Watching your business grow is exciting. But to meet the demands of increased growth, it’s likely that you’ll need to increase production capacity as well.

It might mean that you need to take on more staff, update your equipment or expand your facilities. Most of the time, increasing your production capacity will mean an outlay of cash, but the investment will pay off. The worst case scenario is having too much business to cope with (often by accepting all the work that is coming in), and then if you can’t deliver on time, you’ll lose credibility and can lose customers.

Key strategies to follow

You can look at using some of these strategies at the same time.

Make an investment

If you know that the sudden increase in business is long term and sustainable, then you need to sit down with your advisers and make the decision that you’ll need to expand capacity. This could be additional machinery (or bigger/faster), more people, bigger or more locations for storage, etc. Talk to your bank manager and accountant to identify funding and the length of payback.

Prevent overtrading

If you are swamped, then review all your customers and make the tough decision to only say yes to the best ones. Large orders, pay fast, most profitable. Say no to the customers that are annoying, pay late or take up all your time.

Make the most of your network

Do you have reliable businesses that you can sub-contract to? Identify third party contractors or other companies that could take up extra slack to increase your capacity at any time. Having a number of other people or businesses that you can contract to will also help you assess the demand before you employ extra staff or invest in large pieces of capital.

Review supplier efficiency

Often suppliers can be the problem slowing you down, if you have to wait for them to deliver, or they can only partially deliver. If this happens, try and find a supplier that also has the capacity to supply all your needs as you grow.

Review your internal processes

It’s possible you could increase capacity by being more efficient. Often businesses can produce more by identifying what’s wasting time or output and then eliminate these limiting factors.

This includes:

  • Streamlining systems and processes such as properly delegating work, using technology to set work, ditching un-necessary tasks and making sure staff are working efficiently by conducting a time in motion study.
  • Asking staff in the front line what they think they could do to speed up/reduce wastage. Often they’ll know.

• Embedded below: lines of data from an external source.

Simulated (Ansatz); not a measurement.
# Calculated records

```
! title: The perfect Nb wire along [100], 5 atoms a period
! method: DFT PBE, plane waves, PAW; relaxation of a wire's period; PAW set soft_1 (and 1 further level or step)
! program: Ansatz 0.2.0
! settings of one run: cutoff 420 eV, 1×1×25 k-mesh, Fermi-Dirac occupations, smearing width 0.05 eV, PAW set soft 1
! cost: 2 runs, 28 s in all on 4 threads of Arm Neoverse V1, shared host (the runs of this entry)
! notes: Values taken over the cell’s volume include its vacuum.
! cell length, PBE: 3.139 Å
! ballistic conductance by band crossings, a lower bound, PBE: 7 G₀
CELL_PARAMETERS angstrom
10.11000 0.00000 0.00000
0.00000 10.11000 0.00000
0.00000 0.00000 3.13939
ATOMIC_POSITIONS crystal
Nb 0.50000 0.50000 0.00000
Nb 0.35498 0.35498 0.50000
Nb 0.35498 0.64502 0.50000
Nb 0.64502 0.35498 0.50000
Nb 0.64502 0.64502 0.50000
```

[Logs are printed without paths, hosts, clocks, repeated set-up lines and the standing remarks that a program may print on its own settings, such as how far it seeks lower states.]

Check your staff capability

Increasing capacity is one thing, having staff that can keep up is another. If you started small and have the same employees after significant growth, make sure they are able to manage a larger operation. It’s unusual for a person managing 3 staff to be able to effectively manage 300. Consider:

  • Having the right mix of employees in your business. Who else do you need?
  • Ensuring you have more employees directly contributing to output, than those managing.
  • Removing unnecessary employees if their skills are no longer needed, or retrain them in the new skills they will need as the business grows.
  • Bring in fast any new skills that you need in-house.

Summary

Don’t be afraid to expand your operations if there’s enough demand to justify it. You’ve heard the old saying – you have to spend money to make money – and this is especially true of spending to increase your production capacity if you’re getting the kind of orders that require a larger operation. Make all the internal capacity improvements checks first, become as efficient as possible, and then scale up.